Elections are going to be pretty different this time around with no predetermined results...

I’ve been thinking about Steven A. Cook’s contention that Egypt is not in a crisis; it’s pretty much where we would expect it to be at this point in a political transition of this magnitude. What’s making me think about it is watching the political blocs struggle with each other over acceptable power sharing.

American students often find parliamentary systems confusing. Dozens of political parties, some extremely small or highly localized, vie for seats. It’s very democratic (perhaps more so than our two-party system), but it can be amazingly inefficient, especially because it’s easy to end up with no party having enough votes to form a government. Israel, for instance, is notorious for never having one party win enough seats to form a government.

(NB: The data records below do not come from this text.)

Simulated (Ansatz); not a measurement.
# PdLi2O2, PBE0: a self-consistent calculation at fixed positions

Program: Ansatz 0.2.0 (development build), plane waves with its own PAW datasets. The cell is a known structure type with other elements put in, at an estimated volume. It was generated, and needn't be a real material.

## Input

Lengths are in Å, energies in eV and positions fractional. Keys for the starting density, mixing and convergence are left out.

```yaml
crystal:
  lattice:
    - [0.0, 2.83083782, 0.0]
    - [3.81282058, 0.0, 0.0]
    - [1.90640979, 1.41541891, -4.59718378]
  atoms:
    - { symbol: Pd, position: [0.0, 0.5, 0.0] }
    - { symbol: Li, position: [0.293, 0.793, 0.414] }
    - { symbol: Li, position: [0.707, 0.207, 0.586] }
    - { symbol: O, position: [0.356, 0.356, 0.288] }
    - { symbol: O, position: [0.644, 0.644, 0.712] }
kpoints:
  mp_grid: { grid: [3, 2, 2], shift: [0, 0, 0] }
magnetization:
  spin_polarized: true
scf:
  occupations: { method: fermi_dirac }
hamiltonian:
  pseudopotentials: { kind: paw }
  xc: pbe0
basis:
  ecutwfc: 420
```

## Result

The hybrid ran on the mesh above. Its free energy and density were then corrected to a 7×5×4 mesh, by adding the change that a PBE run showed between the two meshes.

So what the party with the most votes has to do is share power with other parties that have even fewer votes so that, when all these Parliamentary seats are added together, there are enough to form a government.

Egypt is in the first throws of having to actually think about how to form multiple party political blocs. With the exception of the El-Ghad party in 2005, the other parties received one or two seats in most elections as a mere courtesy of Mubarak’s National Democratic Party (the Muslim Brotherhood could not even run as a party and had to run its candidates in 2005 as independents).

So the Egyptian political parties–of which there are dozens–are starting to form political blocs. And unform them. And reform them…

On Oct. 14th, we read in Al-Masry Al-Youm  that four parties – the Socialist Popular Alliance, the Egyptian Socialist Party, the Salam, and the Tayyar – pulled out of “the Egyptian Bloc” because it was running some candidates who had previously run for the National Party. The Social Popular Alliance Party announced that it would form a new bloc  to take part in the elections. Among those expected to join are the Revolution Youth Coalition as well as the Egyptian Socialist, the Egyptian Current and the Egypt Freedom parties..

The Egyptian Bloc–the main secular party alliance, headed by Naguib Sawiris’s Free Egyptians Party–meanwhile denied that it is running any former NDP Candidates. It still has 18 members.

The Islamic parties aren’t doing any better. The Democratic Alliance, led by the Muslim Brotherhood’s Freedom and Justice Party, has lost more than half its original members. First, it lost the venerable Wafd party. Then it lost two Salafi parties, Al-Assala and Al-Fadila, having been insulted by being offered a mere 8 seats each out of the list of 80 they’d hoped to run.

A rush of others followed. The bloc dropped from 40 to 16 in just days. It might have been 15, because the Islamic Gamaa’ party also threatened to pull out, but was kept by a promise to run for 11% of the bloc’s candidate list.

But a story in the Saudi-owned Elaph website October 18 claims the Muslim Brotherhood is taking these defections in stride. With Muslim Brotherhood members recently elected to leadership roles in several syndicates, they figure they are poised for electoral success in both the Shura and the People’s Assembly.

The Wafd Party, meanwhile, has seen two high level officials resign, arguing that the party had failed to take a leadership role in the uprisings, and continued to lag behind the times.